This morning a man woke me at daybreak and invited me inside the church for coffee, and I was on my way in good time.
I'm in Calhoun, now. Still on Highway 41, and should be into Atlanta within a few days.

Wednesday, November 12, 2008

Manchester

Leaving Nashville everything felt a little different. As if all of my ideas about the trip, all of my motivations, all my joys and my worries, had been put in a different pot and shaken around, so that while they all still exist, they're now seen in a different line, and a different light.
I look back now onto certain places that I've been and certain focal points along the trip's timeline, and it seems like a different trip. Like something that happened years ago. I'm in a completely different place mentally than I was a couple of months ago.
In Nashville I was treated like a king. But I feel, more than ever, alone. Not necessarily in a bad way, but in a kind of warm, solid way. As if my solitude, my time away from everyone that I know, has become a friend in itself. I don't know. It's odd, trying to describe how I'm feeling.

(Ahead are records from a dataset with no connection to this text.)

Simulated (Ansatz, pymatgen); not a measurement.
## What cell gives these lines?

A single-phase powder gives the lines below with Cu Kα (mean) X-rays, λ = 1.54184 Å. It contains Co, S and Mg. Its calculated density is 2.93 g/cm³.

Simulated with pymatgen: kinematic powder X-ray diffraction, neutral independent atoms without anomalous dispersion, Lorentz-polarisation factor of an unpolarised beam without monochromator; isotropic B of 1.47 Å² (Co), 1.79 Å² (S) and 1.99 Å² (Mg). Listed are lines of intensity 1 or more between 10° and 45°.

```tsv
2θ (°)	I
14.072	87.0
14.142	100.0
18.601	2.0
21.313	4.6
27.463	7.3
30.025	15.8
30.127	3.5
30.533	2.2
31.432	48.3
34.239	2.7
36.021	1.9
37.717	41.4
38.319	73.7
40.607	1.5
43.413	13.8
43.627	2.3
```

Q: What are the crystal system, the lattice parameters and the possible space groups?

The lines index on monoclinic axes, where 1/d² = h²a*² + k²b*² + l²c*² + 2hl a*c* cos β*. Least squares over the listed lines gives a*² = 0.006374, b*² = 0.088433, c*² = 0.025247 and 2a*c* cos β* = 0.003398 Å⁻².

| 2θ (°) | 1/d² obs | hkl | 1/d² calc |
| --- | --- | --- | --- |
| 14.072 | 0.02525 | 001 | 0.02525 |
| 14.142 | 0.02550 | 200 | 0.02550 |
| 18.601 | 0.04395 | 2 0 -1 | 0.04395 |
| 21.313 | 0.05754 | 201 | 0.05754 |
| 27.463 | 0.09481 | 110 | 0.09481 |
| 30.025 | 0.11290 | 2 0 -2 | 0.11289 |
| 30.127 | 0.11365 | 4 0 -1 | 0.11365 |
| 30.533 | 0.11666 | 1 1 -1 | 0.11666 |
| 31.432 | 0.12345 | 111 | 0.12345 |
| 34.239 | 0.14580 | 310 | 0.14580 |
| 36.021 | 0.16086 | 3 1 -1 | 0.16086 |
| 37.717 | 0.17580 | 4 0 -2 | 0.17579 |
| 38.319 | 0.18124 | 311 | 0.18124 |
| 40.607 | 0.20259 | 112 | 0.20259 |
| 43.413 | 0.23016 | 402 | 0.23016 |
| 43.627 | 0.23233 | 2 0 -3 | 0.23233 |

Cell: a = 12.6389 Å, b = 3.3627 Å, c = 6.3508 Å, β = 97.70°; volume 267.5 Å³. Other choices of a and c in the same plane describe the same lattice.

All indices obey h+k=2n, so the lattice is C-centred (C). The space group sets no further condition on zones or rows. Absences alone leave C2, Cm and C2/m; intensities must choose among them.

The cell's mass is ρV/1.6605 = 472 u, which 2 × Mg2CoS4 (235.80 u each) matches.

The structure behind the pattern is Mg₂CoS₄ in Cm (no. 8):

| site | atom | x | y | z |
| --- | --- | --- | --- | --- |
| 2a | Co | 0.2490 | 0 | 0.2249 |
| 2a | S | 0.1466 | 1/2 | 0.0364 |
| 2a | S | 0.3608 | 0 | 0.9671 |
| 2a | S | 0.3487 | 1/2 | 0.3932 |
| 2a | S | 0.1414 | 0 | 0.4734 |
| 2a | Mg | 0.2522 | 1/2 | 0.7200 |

The first day out of Nashville I walked through the towns of La Verne and Smyrna, and everyone seemed to recognize me. One man pulled over and got a picture of his four or five year old with me, and told me how exited they were to see me. 'You don't know how cool he thinks you are,' the man said, pointing at the kid.
Walking through Murfreesboro, the next day, I ran into a couple of homeless people, who quickly tried to adopt me. They wanted me to follow them around to some shelters in the area where they said I could get a bed. 'Lady at the Room 'n Inn will put you up for a night,' a lady with no teeth was quick to offer. 'And if you promise to try and get a job they'll let you stay for a couple of weeks. But-' and here she gives me a wide grin '-she doesn't like it if you're keeping a bottle under the bed.' In truth, it felt good to know that I can still be mistaken for a hobo.
A few miles past Murfreesboro, a car pulled over a hundred yards up the road from me, and an old lady stepped out and set a McDonald's bag in the gravel. She glanced up nervously, then reached back inside the car and pulled out a fountain drink and set it down, too, before hopping back in the car. As the car passed, the driver, another old lady, waved. 'A little something to eat,' she called, and the car drove off. I sat down to have an unexpected lunch break, and a man on a bike rode up. 'You the guy who's walking across the country?' he asks. 'Saw you in the newspaper. Brought you some snacks, if you're interested.' He unstraps a backpack and pulls out some granola bars and fruit, along with a book. 'Thought you might want something to read, too.' He's actually from Colorado, he says, and we talk for a while. He offers me a place to stay for the night, but it's only noon, and I opt to keep walking.
The next morning, in the little town of Beech Grove, I wake up behind a Church of Christ and get some breakfast in a general store next door. Several locals sit at a table next to mine, and somebody recognizes me as I'm getting ready to go. A couple of the others remember seeing me on TV once they think about it.
A mile or two down the road a car pulls over with two of the people from the store inside. 'Can you take donations?' they ask, and a lady holds out a handful of bills.
Later in the day, as I'm nearing Manchester, another car pulls over, driven by Lynn Taylor, who works for the local newspaper. 'Somebody up at the Beech Grove store said you were headed this way,' she says.
In town, she takes pictures of me at the Veterans' Day gathering, and then treats me to lunch at the Greenleafe Inn. 'I know the owner, here,' Lynn says. 'Let me see if I can get you a room for the night.' She takes Rodney, her friend, in the kitchen and comes back smiling. 'You're staying out of the weather tonight.' She's gotten me dinner and breakfast, too.
As we're eating, a man from the local TV station is shooting film for an advertisement, and when he hears about me he wants to get the story. So I agree to another interview.
Yesterday afternoon the rain came in, and I sat in my hotel room, warm and dry. Today it's still raining, but I'll be heading out, shortly.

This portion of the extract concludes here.